Friday, December 4, 2009

Day Four: The Hemingses of Monticello



Day 4 of The 24 Days of Books celebrates the book that took just about every prize for history writing last year -- including the National Book Award and the Pulitzer Prize: The Hemingses of Monticello: An American Family, by Annette Gordon-Reed -- the paperback version of which was recently published. Blending biography, genealogy, and history, this multigenerational saga traces mixed-race bloodlines that American history has long refused fully to acknowledge. In her book, which is based on prodigious research in the voluminous Jefferson papers and other ­sources, Gordon-Reed traces the experiences of this slave family over three generations. The account begins with Elizabeth Hemings, born in 1735 as the daughter of an African woman and a white sea captain. The Hemings family went to Monticello as part of Martha Wayles Jefferson's inheritance. Individual members eventually found their way to Paris, New York, Philadelphia and Richmond, allowing Gordon-Reed to pre­sent a revealing portrait of the varieties of black life in Jefferson’s era.

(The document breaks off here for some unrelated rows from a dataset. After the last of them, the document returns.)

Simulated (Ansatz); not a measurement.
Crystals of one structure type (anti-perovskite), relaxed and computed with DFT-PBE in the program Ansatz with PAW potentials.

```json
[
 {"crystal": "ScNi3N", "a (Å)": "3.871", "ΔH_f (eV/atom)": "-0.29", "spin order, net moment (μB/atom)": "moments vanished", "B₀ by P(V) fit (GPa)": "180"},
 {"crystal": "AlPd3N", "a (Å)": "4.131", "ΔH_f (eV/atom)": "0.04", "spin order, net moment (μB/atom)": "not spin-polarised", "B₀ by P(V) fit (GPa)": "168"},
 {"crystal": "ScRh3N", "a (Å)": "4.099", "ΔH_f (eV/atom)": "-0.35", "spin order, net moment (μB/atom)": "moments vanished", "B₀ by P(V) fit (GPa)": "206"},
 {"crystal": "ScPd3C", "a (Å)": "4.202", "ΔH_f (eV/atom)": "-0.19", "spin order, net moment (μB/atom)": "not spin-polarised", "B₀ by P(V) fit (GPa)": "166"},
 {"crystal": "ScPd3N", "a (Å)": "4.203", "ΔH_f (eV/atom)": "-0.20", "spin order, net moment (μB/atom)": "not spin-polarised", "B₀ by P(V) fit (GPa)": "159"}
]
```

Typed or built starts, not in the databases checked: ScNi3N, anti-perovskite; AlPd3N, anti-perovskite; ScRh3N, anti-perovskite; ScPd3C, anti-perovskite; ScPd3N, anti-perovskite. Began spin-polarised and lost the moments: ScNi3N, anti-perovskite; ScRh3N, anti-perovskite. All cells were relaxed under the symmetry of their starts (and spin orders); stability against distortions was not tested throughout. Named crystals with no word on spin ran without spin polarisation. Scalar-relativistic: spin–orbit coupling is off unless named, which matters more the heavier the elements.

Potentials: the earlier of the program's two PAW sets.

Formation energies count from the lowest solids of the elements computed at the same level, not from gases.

At the center of the book is the relationship between Sally Hemings and Thomas Jefferson, although Gordon-Reed acknowledges that it is almost impossible to portray accurately the nature of their relationship, given that neither left any historical evidence about their relationship. Jefferson eventually freed Sally's children, and Jefferson's daughter allowed Sally to live with her sons as a free woman. For the other slaves at Monticello, however, Jefferson’s death in 1826 was a catastrophe. To settle his enormous debts, his estate, including well over 100 slaves, was auctioned, destroying the families he had long tried to keep intact.

Gordon-Reed, a Guggenheim Fellow, is a professor of law at New York Law School and a professor of history at Rutgers University.